Molly Thomasy Blasing (PhD, Slavic Studies, 2014)
Slavic Studies PhD alum Molly Thomasy Blasing is currently an Assistant Professor of Russian Studies in the Department of Modern and Classical Languages, Literatures, and Cultures at the University of Kentucky in Lexington where she teaches courses on Russian language, literature, culture, and cinema. Supervised by Professor (Emeritus) David Bethea, her dissertation at UW was titled Writing with Light: Photo-Poetic Encounters in Tsvetaeva, Pasternak, and Brodsky, and her research interests include modern and contemporary Russian poetry, the intersection of literature and the visual arts, Russian cinema, contemporary theater and political performance, and language pedagogy. We caught up with Professor Blasing on the eve of the publication of her first book, Snapshots of the Soul: Photo-Poetic Encounters in Modern Russian Culture (Cornell University Press).

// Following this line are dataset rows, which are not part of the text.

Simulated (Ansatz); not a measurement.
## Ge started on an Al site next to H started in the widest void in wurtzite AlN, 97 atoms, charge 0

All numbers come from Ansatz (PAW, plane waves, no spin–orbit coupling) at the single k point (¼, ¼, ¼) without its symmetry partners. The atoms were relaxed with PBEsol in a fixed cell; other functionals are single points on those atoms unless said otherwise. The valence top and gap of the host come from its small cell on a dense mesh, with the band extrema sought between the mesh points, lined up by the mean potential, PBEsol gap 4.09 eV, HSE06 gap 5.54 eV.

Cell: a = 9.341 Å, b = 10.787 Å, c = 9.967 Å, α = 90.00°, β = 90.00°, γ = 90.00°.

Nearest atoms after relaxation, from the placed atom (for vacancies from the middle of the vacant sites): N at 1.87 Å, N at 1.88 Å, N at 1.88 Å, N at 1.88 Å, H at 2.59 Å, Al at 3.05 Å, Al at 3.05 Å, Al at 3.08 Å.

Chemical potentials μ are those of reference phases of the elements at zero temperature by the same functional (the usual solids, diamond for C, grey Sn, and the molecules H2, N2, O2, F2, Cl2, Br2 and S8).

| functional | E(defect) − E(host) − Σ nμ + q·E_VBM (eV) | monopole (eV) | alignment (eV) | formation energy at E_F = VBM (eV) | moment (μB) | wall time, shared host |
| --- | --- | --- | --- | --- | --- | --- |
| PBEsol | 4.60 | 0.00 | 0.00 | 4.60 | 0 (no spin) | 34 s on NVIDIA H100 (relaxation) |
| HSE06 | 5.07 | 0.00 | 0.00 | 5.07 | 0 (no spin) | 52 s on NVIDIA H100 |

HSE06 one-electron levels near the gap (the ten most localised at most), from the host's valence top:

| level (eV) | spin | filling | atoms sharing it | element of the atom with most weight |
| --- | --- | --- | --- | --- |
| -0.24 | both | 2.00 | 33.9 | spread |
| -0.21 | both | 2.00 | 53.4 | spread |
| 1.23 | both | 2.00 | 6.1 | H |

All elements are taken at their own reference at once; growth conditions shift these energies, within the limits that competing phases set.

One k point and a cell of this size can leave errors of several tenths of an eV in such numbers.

Congratulations on your forthcoming (first, but certainly not last) book. Could you tell us something about it and when it will be out?
Thank you! I’m excited that this project that I’ve been living with for such a long time is going to be a book. Snapshots of the Soul comes out in July 2021 from Cornell University Press. The book considers the place of photography in the Russian poetic imagination. I use case studies of Pasternak, Tsvetaeva, Brodsky, Akhmadulina and a few contemporary poets to show how photography operates as both inspiration and opponent for Russian poets who are using lyric poetry to capture and convey human experience in the world. I write in the introduction about ontological connections between the lyric and the snapshot, and I explore throughout the book how and why poets are drawn to the language, representation power, and metaphorical possibility that photography offers. In some cases, I look at how poets write about particular photographs that they took or encountered in their lives. But something this book does that is novel is to think beyond ekphrasis, to explore how photochemical metaphors and the language of photography make their way into Russian poetry in places where photography is perhaps not the obvious subject of the poem.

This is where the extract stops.